As for the effect of wealth, great wealth in private hands is not an advantage; it, too, is a morbid condition, and under its evil influence the scum of society is steadily and increasingly produced. It is perhaps as hard for a great nature to overcome the difficulties of our illegitimate wealth as those of our illegitimate poverty. Still some do it. We have but to study the biographical dictionary to find that the proportion of great men to rich and poor is about the same as the proportion of those two classes, that is all.
Meanwhile the healthy truth under this is the physiological law that exercise develops function. Whatever power you have is increased by exercise to a certain extent. But you must first have your power. A punching bag helps develop your muscles if rightly used, but it does not make them. Your daily food is the prime factor.
To get the best results from people they must first be born in good condition—starved mothers and exhausted fathers are not advantageous; then kept in good condition;—good air, good food, good clothing. Does anyone wish to claim that poor air or poor food or poor clothing is advantageous? When you have good stock, and give it all the advantages of true education, bringing out and correlating all its powers, then the strong and active creature can maintain and develop those powers by exercise. But dumbbells in place of dinner do not strengthen.
One more very common attitude of mind with regard to work, not as fundamental as the foregoing, and not founded on any law whatever, but on arbitrary and evil conditions, is our general contempt for it.
Regarding it, as we must under the Want theory, as done only to gratify a want; regarding it, as we must under the Ego concept, as done by the individual for the individual, it does seem a poor thing enough. Why should we honour and approve the never-so-ingenious efforts of a person to keep himself alive, so scornfully described in a poem of Robert Buchanan:
“Struggle, speculate, dig, and bleed,
Reap the whirlwind of Venus’ seed,
O senseless, impotent human breed!”
But beyond the legitimate scorn of a social creature for what he estimates as an individual activity, comes our illegitimate scorn based on lamentable, evil conditions.
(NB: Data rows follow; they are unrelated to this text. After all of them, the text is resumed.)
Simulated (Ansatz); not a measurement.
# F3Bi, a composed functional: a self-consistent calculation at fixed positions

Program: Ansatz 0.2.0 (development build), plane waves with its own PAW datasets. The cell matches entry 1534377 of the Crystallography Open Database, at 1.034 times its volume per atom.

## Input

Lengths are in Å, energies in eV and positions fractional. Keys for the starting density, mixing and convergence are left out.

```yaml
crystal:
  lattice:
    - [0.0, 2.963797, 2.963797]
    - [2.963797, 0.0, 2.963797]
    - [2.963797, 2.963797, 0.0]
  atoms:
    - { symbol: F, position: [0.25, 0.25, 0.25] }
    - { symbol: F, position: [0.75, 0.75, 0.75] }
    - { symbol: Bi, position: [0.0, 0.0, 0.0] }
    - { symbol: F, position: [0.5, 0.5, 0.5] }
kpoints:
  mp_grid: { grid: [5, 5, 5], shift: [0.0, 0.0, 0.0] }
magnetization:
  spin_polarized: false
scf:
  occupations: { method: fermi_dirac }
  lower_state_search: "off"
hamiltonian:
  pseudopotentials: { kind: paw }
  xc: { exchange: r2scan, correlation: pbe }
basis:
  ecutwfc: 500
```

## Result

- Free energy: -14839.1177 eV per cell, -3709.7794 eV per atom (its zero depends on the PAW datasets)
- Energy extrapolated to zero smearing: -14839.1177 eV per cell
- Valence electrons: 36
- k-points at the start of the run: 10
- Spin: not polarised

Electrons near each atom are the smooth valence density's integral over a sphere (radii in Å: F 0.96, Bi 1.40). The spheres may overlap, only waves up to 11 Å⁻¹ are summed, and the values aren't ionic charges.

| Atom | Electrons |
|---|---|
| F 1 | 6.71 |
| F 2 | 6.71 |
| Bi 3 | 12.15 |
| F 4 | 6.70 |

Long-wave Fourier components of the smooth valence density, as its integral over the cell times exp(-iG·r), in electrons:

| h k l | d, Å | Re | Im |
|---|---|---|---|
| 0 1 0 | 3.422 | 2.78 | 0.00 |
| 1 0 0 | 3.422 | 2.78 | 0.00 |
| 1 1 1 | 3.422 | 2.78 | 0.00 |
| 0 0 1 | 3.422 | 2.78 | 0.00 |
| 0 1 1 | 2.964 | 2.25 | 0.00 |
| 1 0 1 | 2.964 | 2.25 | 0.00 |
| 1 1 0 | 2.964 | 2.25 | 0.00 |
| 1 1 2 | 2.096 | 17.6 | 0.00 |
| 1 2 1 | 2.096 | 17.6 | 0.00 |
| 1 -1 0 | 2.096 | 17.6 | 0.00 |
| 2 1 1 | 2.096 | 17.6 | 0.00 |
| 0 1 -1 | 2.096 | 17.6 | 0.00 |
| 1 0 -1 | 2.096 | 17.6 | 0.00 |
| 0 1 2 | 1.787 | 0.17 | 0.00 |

The work of the free mother in the matriarchal period was never despised; when men enslaved women their work became contemptible. So when the despised captive was made to labour, his work also was held contemptible. And then, as Veblen shows so irrefutably, this primitive attitude was retained through all the centuries in the stagnant pool of leisure-class life, that singular medium wherein the active modern world may find preserved a sedimentary deposit of most ancient times. This class and its customs and habits of mind, being revered by us, we have made permanent and constantly reinforced the scorn of work which else would have been contradicted long since by every fact of progressing civilisation.